UFC, betting it didn't need Conor McGregor to make UFC 200 the showcase and spectacle befitting its moniker, got burned, embarrassed and exposed. President Dana White will not be making that same mistake at UFC 205.

On Thursday, UFC announced that its first-ever fight card in New York City will be headlined by McGregor fighting lightweight champion Eddie Alvarez for the 155-pound title. The fight offers McGregor a shot at becoming the sport's first simultaneous duel-weight champion, provides the blockbuster bout UFC 205 needed, and gives White an important reset button to correct a mistake he made months ago.

Wipe the slate clean. Because while White's stubbornness -- and McGregor's own bullheaded approach -- turned UFC 200 from a celebration of the sport to a night best not remembered, this makes up for it.

The fact is that UFC 200 wasn't just another event. It was a touchstone to the sport's growth, a crossover moment that moved beyond its MMA-loyalist base as an easy narrative to sell to the mainstream. It needed a sure thing, at least in buzz and salesmanship, and without McGregor it fell short.

UFC 205 in the Big Apple is the last shot for the sport to be presented with the same circumstances -- well, at least until UFC 250. There was no getting this one wrong, which means bowing to McGregor's whims, letting him keep his belt at 145 pounds, and grinning and bearing it is very, very good business.

The best organizations learn from their mistakes.

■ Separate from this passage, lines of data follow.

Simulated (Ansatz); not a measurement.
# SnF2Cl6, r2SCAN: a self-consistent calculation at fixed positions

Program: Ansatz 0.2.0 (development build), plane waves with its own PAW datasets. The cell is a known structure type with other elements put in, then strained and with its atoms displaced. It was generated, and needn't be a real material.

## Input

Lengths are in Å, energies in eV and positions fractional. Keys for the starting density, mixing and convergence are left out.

The ascending sports franchises, leagues and companies get to the top of the mountain by evolving.

And the best leaders learn when to take a step back and cede, for the moment, to whatever star can take everyone to the next level.

That, today, is McGregor. He's a star, one created by UFC but big enough to buck it -- for the time being. That's a testament to the organization as much as it's an irritant. Success, in this world, means creating monsters you can't always control.

The fact McGregor will fight Alvarez isn't just a thrilling fight that will draw eyeballs, propel the sport forward, earn an enormous profit and allow the UFC's big moment in New York to live up to all the hype and effort. It's also White putting the sport ahead of his ego.

That's easier said than done. White turned UFC into a multi-billion-dollar empire, literally, by ruling with an iron fist. His will was the way forward, period, and that way turned out to be paved in gold. But that changed when the sport did, and McGregor became the first star capable of saying: To hell with you, now it's about me.

And it was. I wrote in August that it was time for White to simply back off. After UFC 202, McGregor wanted Diaz for a trilogy fight. Diaz wanted McGregor. And White was unequivocal: "We're definitely not doing this a third time right now," he told TMZ shortly afterward. "Conor's either gonna go defend his title or give his title up. Then we'll figure out where we go from there."

McGregor, at the post-fight press conference, told White and UFC, nicely, that the idea of losing his belt if he didn't defend it in his next fight was dumb. He wouldn't play ball.

This is a compromise of sorts, but it's one that gives McGregor just what he wants. He retains his belt. He fights at 155 pounds. He gets to be the center of attention while chasing a second belt, and he gets to hold the 145 division hostage. Ego, challenge and -- for now -- power. A headliner getting a win over his boss. That's the stuff stars are made of, and White was smart enough to recognize it and let it happen.

There's also the fact this is going to be a ridiculously tantalizing showdown. UFC has fought for respectability, relevance and wealth in its long journey to near the top of the mainstream sports world. Conquering New York was one of the final peaks to climb, and now the card will live up to that moment, that city and that opportunity.

McGregor-Alvarez is astounding. And it's buttressed by Donald Cerrone vs. Kelvin Gastelum, Frankie Edgar vs. Jeremy Stephens, and a handful of other real good fights. When Nov. 12 rolls around, Madison Square Garden -- and a view of these fights and a main event that could be every bit as tantalizing as McGregor-Diaz -- will one of the most coveted sports tickets out there.

How'd we get here?

White built an empire only to realize that he needed to let McGregor act like a king, even if just for a day.